3 Signs You May Have Become a Bitter Person
A pattern of bitterness doesn’t have to be a permanent mental state.
Posted November 18, 2022 | Reviewed by Davia Sills
- Feeling bitter is typically a consequence of accumulated anger and sadness as a result of past experiences.
- Work and personal relationships are often impacted when a person has become bitter.
- Adopting a new approach to life—taking action—can reduce bitterness and increase one’s hope for the future.
The progression to becoming emotionally bitter is much like the progression of the physical growth of a child. While the parent of a young child, for example, doesn’t notice how much their child grows in height each day, there comes a time when the parent suddenly recognizes how much the child has grown over time. The progression to becoming bitter happens in a similar way—slowly but following an escalating pattern until a difference is clearly recognizable later.
What does “bitter” mean?
Feeling emotionally bitter refers to feelings of sadness and anger, especially accumulated anger over time. Because feeling bitter involves a mix of emotions, it can often be difficult to identify and express in simple terms.
Read on for multiple signs of bitterness to conduct a quick self-inventory to determine whether you may have become bitter.
You find yourself getting irritated frequently, triggered by little things that probably shouldn’t bother you.
When a person becomes bitter, the most obvious effect is on their mood. Specifically, the bitter person’s baseline mood is often angry, disappointed, or irritable. The feelings are difficult to let go of and often don’t seem to have a clear precipitant.
A simple way to measure your own mood is to think about the past several days and ask yourself, on a 1-10 scale, how content and positive you felt, on average, each day. If you’re being honest with yourself, and your average numbers are low, that’s a clear sign. An additional way to measure your mood is less obvious. Think about the past several days and ask yourself if you did any of the following:
- Sent an angry or frustrated email or left a similar voicemail
- Got into a verbal conflict of any kind with anyone in your personal or professional life
- Had a negative emotional reaction to a stranger you encountered while driving, at work, or running errands
- Snapped at anyone in response to something they said or asked
If you engaged in any of these behaviors in the past few days and also have a habit of doing any of these things on a regular basis, you may have gotten into a bitter spiral that requires your attention.
When taking inventory of your closest relationships, you feel that others don’t fully understand you or appreciate all that you do.
As a rule, the quality of personal and professional relationships suffers when a person has become bitter. While relationships are intended to be sources of support, encouragement, and openness, the bitter person comes to feel that relationships are frustrating and unsatisfying. Bitter individuals have lost faith and trust in others close to them, telling themselves that relationships are not worth the hassle because no one ultimately cares enough about them anyhow. A simple measure to assess whether you have grown bitter in your relationships is to ask yourself the following questions based, again, on a 1-10 scale:
- How appreciated do I feel by my romantic partner?
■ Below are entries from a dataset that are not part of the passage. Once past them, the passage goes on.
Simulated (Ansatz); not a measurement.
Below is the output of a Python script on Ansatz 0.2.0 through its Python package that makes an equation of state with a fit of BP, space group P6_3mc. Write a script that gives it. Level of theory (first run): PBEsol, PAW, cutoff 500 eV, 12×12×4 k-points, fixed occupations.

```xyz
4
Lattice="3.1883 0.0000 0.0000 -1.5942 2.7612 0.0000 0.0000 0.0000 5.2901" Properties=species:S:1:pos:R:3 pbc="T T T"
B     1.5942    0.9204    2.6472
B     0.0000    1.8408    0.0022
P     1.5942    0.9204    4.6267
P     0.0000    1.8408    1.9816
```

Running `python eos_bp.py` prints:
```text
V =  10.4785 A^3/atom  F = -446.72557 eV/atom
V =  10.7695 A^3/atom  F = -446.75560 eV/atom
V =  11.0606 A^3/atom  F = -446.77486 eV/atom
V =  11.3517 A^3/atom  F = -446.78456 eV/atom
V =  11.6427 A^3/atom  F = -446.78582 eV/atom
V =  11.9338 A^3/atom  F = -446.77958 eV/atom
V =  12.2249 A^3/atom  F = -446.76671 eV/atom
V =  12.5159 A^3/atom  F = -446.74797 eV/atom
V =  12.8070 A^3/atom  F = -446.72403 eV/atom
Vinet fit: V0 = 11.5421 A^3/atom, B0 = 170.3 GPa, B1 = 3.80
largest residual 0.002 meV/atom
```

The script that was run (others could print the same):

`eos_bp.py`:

- If single, how appreciated did I feel by my last romantic partner?
- How much do those around me understand and validate my feelings when I share them, especially my frustration or anger?
These questions and the data they produce are important because they point to clear self-help areas to focus on if your numbers fall in the wrong, negative direction.
You’ve come to believe that it’s possible you may never feel truly happy.
When you consider unhappiness, you may first associate it with depression. It’s true that depression includes feeling unhappy, but many times individuals who feel unhappy actually feel more angry or bitter than depressed. Bitterness is not only a mix of sadness and anger but also an accumulation of disappointments across the various parts of a person’s life over time.
It would be difficult for anyone to feel positive and hopeful if what they’ve experienced is a series of situations and relationships that leaves them feeling misunderstood, overlooked, uncared for, or even erased. When a person becomes bitter, there’s often a sense of betrayal about how life has treated them. A self-pity or victim mindset can take hold, which leaves little room for hope for the future.
An action plan to move beyond bitterness.
It’s crucial to understand that anyone has the feelings they have for a reason, and bitter individuals are no exception. Becoming bitter is the likely consequence of feeling invalidated and unappreciated in one too many situations and relationships, but the problem snowballs when the hurt, bitter person gives in and gives up. Instead of giving up, two words—taking action—can make the difference between a life that is isolated and one that is connected.
Specifically, the tendency to overthink and over-feel are part and parcel of bitterness, so the next time you engage in either practice, spring into action by shifting to a productive activity that distracts you. Increase your sense of connection by calling a friend or talking more with someone you live with than you normally would, including asking questions that show curiosity about how they have been doing lately. Take inventory of your self-care practices that are peaceful and reflective in nature, including outdoor walks and meditation, to soothe your central nervous system. Finally, consider seeking out a mental health professional who can provide helpful support.
Ultimately, the process of becoming a bitter person is sneaky and slow, making it difficult to detect while it’s happening. Asking a few simple questions can help to identify the difference between an occasional bad mood and a more serious pattern of emotional bitterness.
A pattern of bitterness is concerning, but the bitterness doesn’t have to be permanent.
Adopting a new approach to life—taking action—can reduce bitterness and increase one’s hope for the future.